White Publishing Company

Chris & Allyson vs. Europe (2013)

Amsterdam Day One: The Cheese Museum. Science Center NEMO. Scheepvaartmuseum. Natura Artis Magistra. Portuguese Synagogue. Leidseplein.

The charms of this Dutch city have enchanted visitors for centuries, in the brief moments when they are not lurching through the streets in a drug-addled haze, searching for prostitutes. The intricate tapestry of its history includes artistic legends, global intrigue and cheese. And countless people have plunged headlong into the romance of Amsterdam's canals, after attempting to dodge the city's endless procession of psychotic bicyclers.

Lets go, Amsterdam!

Your adventure in Amsterdam -- or any respectable European city -- begins in the train station. America was shaped by trains, but threw them under the bus once automobiles hit the scene. Trains are more practical in Europe, where most countries are no bigger than (but far more exciting than) Delaware. The train station is a thriving center where pickpockets and urchins alike can practice their trade on the never-ending procession of newcomers. It is a usually a grand building with many architectural flourishes, and also mysterious-smelling people carrying backpacks that could hold upward of three corpses.

Amsterdam's hauptbanhof (German for "house of odorous drifters") can be reached after a short ride from the airport. It is a cavernous building located on an island near the IJ. The IJ, in case you were wondering, is a bay. In addition to having only two letters, its name is entirely in capital letters, to emphasize that the Netherlands is a foreign and mysterious place. Be sure to take in the architecture. Amsterdam Centraal station was designed in the late 19th century by Pierre Cuypers, the same architect behind the Rijksmuseum -- a building you will almost certainly be forced to visit by a traveling companion.

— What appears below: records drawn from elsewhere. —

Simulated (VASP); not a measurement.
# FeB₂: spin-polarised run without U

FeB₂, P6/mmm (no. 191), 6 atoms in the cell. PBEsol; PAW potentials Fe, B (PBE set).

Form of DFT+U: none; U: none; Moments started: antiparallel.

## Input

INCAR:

You're probably toting some luggage, so the first thing to do is drop your bags at the hotel. For the purposes of this tour, you are staying at the Hotel Pulitzer, a glamorous hotel that your wife booked using her Starwood points. The Pulitzer is carved out of 25 historic "canal houses," the famous structures that give Amsterdam its iconic look; it is only a mile from Amsterdam Centraal and just two blocks from the Anne Frank house, which you will also definitely be dragged to. The Pulitzer has an elegant bar, a private canal boat and a courteous staff. It will also be mentioned to you at least 321 times during your visit that the cast of "Ocean's 12" stayed there during filming.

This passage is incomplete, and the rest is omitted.